How Tough Federal Prosecutor Decided Not To Send A Defendant To Prison


The Oregonian tells the story of how a tough federal prosecutor in Portland became friendly with a defendant after they were forced to meet with a judge twice a month. In 2013, DeQuandre Davis, who had been convicted of a robbery, was arrested with a gun and tested positive for marijuana. Judge Paul Papak refused prosecutor Stacie Beckerman’s request to jail Davis until trial and ordered him to participate in something called the Court Assisted Pretrial Supervision program. It’s a way to keep defendants out of trouble while their cases make their way through the system. “I was apoplectic,” Beckerman said. “He needed to be put away.”
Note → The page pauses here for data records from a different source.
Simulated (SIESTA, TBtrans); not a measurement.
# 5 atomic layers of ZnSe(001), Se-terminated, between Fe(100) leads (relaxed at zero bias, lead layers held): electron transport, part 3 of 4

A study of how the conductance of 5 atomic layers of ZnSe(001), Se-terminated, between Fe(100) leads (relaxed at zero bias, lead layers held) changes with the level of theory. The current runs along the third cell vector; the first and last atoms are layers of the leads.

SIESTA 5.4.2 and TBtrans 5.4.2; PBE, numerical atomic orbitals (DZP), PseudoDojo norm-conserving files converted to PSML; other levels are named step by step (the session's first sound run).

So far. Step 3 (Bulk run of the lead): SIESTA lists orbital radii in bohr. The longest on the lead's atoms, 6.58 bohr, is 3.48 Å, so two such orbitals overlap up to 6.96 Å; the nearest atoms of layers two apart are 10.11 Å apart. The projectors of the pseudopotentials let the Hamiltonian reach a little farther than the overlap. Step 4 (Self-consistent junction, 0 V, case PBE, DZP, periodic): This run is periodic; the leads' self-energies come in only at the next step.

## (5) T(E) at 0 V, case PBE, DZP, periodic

Davis eventually pled guilty to the gun charge, and he faced 10 years in federal prison. After many sessions, Beckerman came to believe that Davis was trying to make meaningful changes in his life, that he had found the right attitude. Davis found work on an assembly line at a local food company and enrolled in a community college. Finally, Beckerman recommended that a judge not send Davis to prison, and he was put on probation. Surprisingly, the defendant attended the ceremony where Beckerman became a judge herself. “The culture needs to change,” she said, explaining that now, “The measure of a prosecutor’s success is the length of prison sentence they obtain.”